Understanding any_not_null()

The any_not_null() function is crucial for union patterns:

# After union, you typically have sparse data:
# Row 1: current_sum=100, prev_sum=null
# Row 2: current_sum=null, prev_sum=80

aggregate current:any_not_null(current_sum),
          previous:any_not_null(prev_sum),
          group_by(service_name)

# Result:
# Row 1: current=100, previous=80

How it works:

  • Groups by service_name (or other dimensions)
  • For each group, finds any non-null value across all union rows
  • Collapses sparse union into single row per group

Alternative functions:

  • any() - Picks arbitrary value (may be null)
  • min() / max() - Numeric min/max (only for numbers)
  • any_not_null() - Best for union collapse (picks any non-null)

Common Patterns Summary

Use CaseSubqueries NeededKey Verbs
Period-over-period (metrics)2+timeshift, align, union, any_not_null()
Period-over-period (events)2+timeshift, statsby, union, any_not_null()
Time-series comparison2+timeshift, align, union, any_not_null(), group_by(_c_bucket)
Complex calculations1-3make_col, pipeline stages

Note: For A/B comparisons across different filter conditions, use conditional columns with if() statements instead of subqueries. For multi-dataset joins, use lookup or join verbs (see working-with-resources skill).

Troubleshooting

Issue: "Columns don't match in union"

Cause: Union requires exact column name matches

Solution: Ensure both subqueries produce same column names

# WRONG - column names don't match
@a <- @ { aggregate count_a:count() }
@b <- @ { aggregate count_b:count() }
<- @a { union @b }  # Error!

# CORRECT - same column names
@a <- @ { aggregate cnt:count() }
@b <- @ { aggregate cnt:count() }
<- @a { union @b }  # Works!

Issue: "All nulls after any_not_null()"

Cause: group_by dimensions don't align across union sources

Solution: Verify both subqueries group by same dimensions

# WRONG - different group_by
@a <- @ { aggregate cnt:count(), group_by(service_name) }
@b <- @ { aggregate cnt:count(), group_by(namespace) }
<- @a { union @b; aggregate total:any_not_null(cnt), group_by(service_name) }
# Result: Nulls (no matching groups)

# CORRECT - same group_by
@a <- @ { aggregate cnt:count(), group_by(service_name) }
@b <- @ { aggregate cnt:count(), group_by(service_name) }
<- @a { union @b; aggregate total:any_not_null(cnt), group_by(service_name) }

Issue: "Timeshift has no effect"

Cause: Timeshift applied AFTER align (too late!)

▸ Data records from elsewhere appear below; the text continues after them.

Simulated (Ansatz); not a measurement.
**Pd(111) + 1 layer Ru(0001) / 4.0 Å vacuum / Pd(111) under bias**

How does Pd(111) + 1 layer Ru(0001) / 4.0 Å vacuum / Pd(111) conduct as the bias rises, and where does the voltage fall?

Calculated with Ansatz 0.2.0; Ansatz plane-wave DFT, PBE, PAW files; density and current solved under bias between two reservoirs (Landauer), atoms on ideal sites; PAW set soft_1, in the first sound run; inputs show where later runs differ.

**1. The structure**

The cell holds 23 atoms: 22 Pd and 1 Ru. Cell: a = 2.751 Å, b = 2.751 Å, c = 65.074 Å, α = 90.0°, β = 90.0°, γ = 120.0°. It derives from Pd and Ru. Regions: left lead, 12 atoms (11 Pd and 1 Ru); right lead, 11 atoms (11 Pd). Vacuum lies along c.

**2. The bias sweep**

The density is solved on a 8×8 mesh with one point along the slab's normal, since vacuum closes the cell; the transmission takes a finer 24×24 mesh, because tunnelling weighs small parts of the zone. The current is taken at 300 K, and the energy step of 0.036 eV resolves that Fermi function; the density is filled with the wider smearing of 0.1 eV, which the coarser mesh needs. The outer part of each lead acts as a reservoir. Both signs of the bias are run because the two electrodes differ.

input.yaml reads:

Solution: Always timeshift BEFORE align

# WRONG - timeshift after align
@previous <- @ {
    align rate:sum(m("metric"))
    timeshift 1h                # Too late!
}

# CORRECT - timeshift before align
@previous <- @ {
    timeshift 1h                # First!
    align rate:sum(m("metric"))
}

Issue: "Can't reference @label"

Cause: Trying to use label before it's defined

Solution: Define subquery first, then reference it

# WRONG - @combined used before definition
<- @combined { ... }
@combined <- @ { ... }

# CORRECT - define first
@combined <- @ { ... }
<- @combined { ... }

Performance Considerations

When to Use Subqueries vs Single Query

Use subqueries when:

  • Period-over-period comparison (timeshift required)
  • Building complex intermediate results
  • Readability improves significantly

Avoid subqueries when:

  • Simple A/B comparison (use conditional columns)
  • Single metric aggregation
  • Performance is critical (subqueries add overhead)

Optimization Tips

  1. Filter early: Apply filters in subqueries, not after union

    # GOOD
    @current <- @ {
        filter service_name = "frontend"  # Filter early
        align rate:sum(m("metric"))
    }
    
    # BAD
    @current <- @ {
        align rate:sum(m("metric"))
    }
    <- @current {
        filter service_name = "frontend"  # Filter late (processes all services)
    }
    
  2. Use options(bins: 1) for summaries: Reduces data volume in union

    @current <- @ {
        align options(bins: 1), rate:sum(m("metric"))  # Single row per service
        aggregate total:sum(rate), group_by(service_name)
    }
    
  3. Limit union sources: Each union source adds processing cost

Comparison: Subquery Union vs Window Functions

Both can solve period-over-period comparison, but have different tradeoffs:

AspectSubquery + UnionWindow(lag)
SyntaxMore verboseMore concise
FlexibilityCan compare any time periodsLimited to adjacent rows
PerformanceProcesses data twiceSingle pass
Time bucketsAligns arbitrary periodsOnly sequential buckets
Use caseDay-over-day, week-over-weekRow-to-row change detection

Example: Hour-over-hour rate of change

# Window approach (simpler for sequential buckets)
align 1h, rate:sum(m("span_call_count_5m"))
| make_col prev_rate:window(lag(rate, 1), group_by(service_name))
| make_col change:rate - prev_rate
| make_col pct:if(prev_rate > 0, (change / prev_rate) * 100, 0)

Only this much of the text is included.